If I received a dollar for every time a company thundered it would “vigorously defend” against a damning lawsuit and then settled, I’d be a very wealthy man.
In a follow-up story, Bloomberg reported that Ahn, 53, worked for Royal Bank for 25 years and claims in her lawsuit that she “was identified by RBC as a possible successor for the CEO position.” The Globe and Mail said Ahn was promoted to CFO from a senior vice-president role, bypassing the executive-vice-president level.
“Over 25 years of employment with RBC, Ms. Ahn proved herself as a loyal, trustworthy, and an extraordinarily talented leader, who overcame many gender-based hurdles during her employment,” Ahn states her lawsuit.
Ahn claims in her lawsuit that CEO Dave McKay texted her to meet with him the following morning, but he wasn’t there. Instead, Ahn says she was blindsided by questions from a lawyer about her relationship with Mason and her laptop and cell phones were seized. If McKay was indeed grooming Ahn as a possible successor, I thought it reflected poorly on him that he didn’t attend.
McArdle, the Royal Bank spokeswoman, wasn’t bluffing when she said Royal Bank would “vigorously” defend against her allegations. The bank last week dropped a shoe that landed with a deafening thud.
As first reported by the Globe and Mail, Royal Bank filed a blistering 29-page statement of defense and a counterclaim seeking damages for “the excess compensation the bank says Ahn caused it to pay to Mr. Mason in breach of her fiduciary duties,” and to claw back bonus pay to Ahn totaling $3.3 million.
What kind of evidence does Royal Bank have to back up its assertions? I recommend you be seated while reading the rest of this post.
Royal Bank’s court filing cites text messages, instant messages and e-mails between Ahn and Mason. In those communications, they used pet names for each other – “Prickly Pear” for Ms. Ahn and “KD” for Mr. Mason – and celebrated their “anniversary date,” exchanged love poems and expressed strong feelings for each other. In one exchange in March 2019, Ahn messaged Mason to say, “I love you,” and Mr. Mason replied 15 seconds later: “I love you too.”
RBC says there were text messages that “fantasized about a life together, such as reading in bed together.” Mason, a seemingly renaissance man, allegedly drafted a poem that made references to Ahn.
As reported by Bloomberg, Royal Bank alleges that Ahn and Mason used calendar invites to schedule “liquidity meetings,” which the bank said was code for going for cocktails. At one such meeting, the two scribbled notes about their drink orders and other topics such as “concert, night out, winery” on a coaster from Canoe, an upscale restaurant in Toronto’s financial district. Mason had the coaster encased in plexiglass and kept it in his office, RBC claims.
Ahn and Mason apparently appreciate very good food. Canoe, which celebrates Canadian-inspired cuisine and has breathtaking views from the 54th floor of Toronto Dominion’s headquarters building, is a Starkman Approved restaurant and long my favorite Toronto eatery.

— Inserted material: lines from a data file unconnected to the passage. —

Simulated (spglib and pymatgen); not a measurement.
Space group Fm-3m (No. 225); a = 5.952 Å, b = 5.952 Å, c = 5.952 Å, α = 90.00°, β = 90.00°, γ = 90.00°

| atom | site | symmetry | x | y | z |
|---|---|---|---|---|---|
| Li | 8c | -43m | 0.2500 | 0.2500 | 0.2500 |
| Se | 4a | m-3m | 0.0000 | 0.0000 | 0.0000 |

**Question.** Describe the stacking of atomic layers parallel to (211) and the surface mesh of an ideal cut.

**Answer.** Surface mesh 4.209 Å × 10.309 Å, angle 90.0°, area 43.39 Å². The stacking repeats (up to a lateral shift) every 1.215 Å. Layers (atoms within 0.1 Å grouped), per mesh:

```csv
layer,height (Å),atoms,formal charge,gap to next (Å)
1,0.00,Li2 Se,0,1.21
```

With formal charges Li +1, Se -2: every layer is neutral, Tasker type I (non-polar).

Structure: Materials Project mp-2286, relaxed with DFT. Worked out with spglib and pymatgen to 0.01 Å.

On March 11, Royal Bank says it received an anonymous whistle-blower complaint alleging that Ahn and Mason were in an intimate relationship. The whistle-blower alleged that the two executives “had been seen hugging and kissing and exiting the elevators at the Fairmont Royal York hotel in downtown Toronto together,” and questioned why Mason had been promoted.
The Royal York hotel is next door to Royal Bank’s headquarters, and when I lived in Toronto, the hotel’s Library Bar was a popular watering hole for the bank’s traders. As I’ve previously written, the Library Bar is where I sampled my first and still best martini, rivaled only by the one served by Leona at the former Saffers Restaurant and Bar on the ground floor of Royal Bank’s headquarters. (Working with Royal Bank had many fringe benefits).
RBC alleges that Ahn and Mason exchanged increasingly “intimate communications” over a period of years, sometimes through RBC’s corporate messaging systems. Mason also allegedly ordered two copies of a 43-page “LoveBook” online, which were delivered to his RBC office, and which the bank alleges celebrated their 10th anniversary. “Prickly Pear and KD lived happily ever after!” the book said, according to Royal Bank.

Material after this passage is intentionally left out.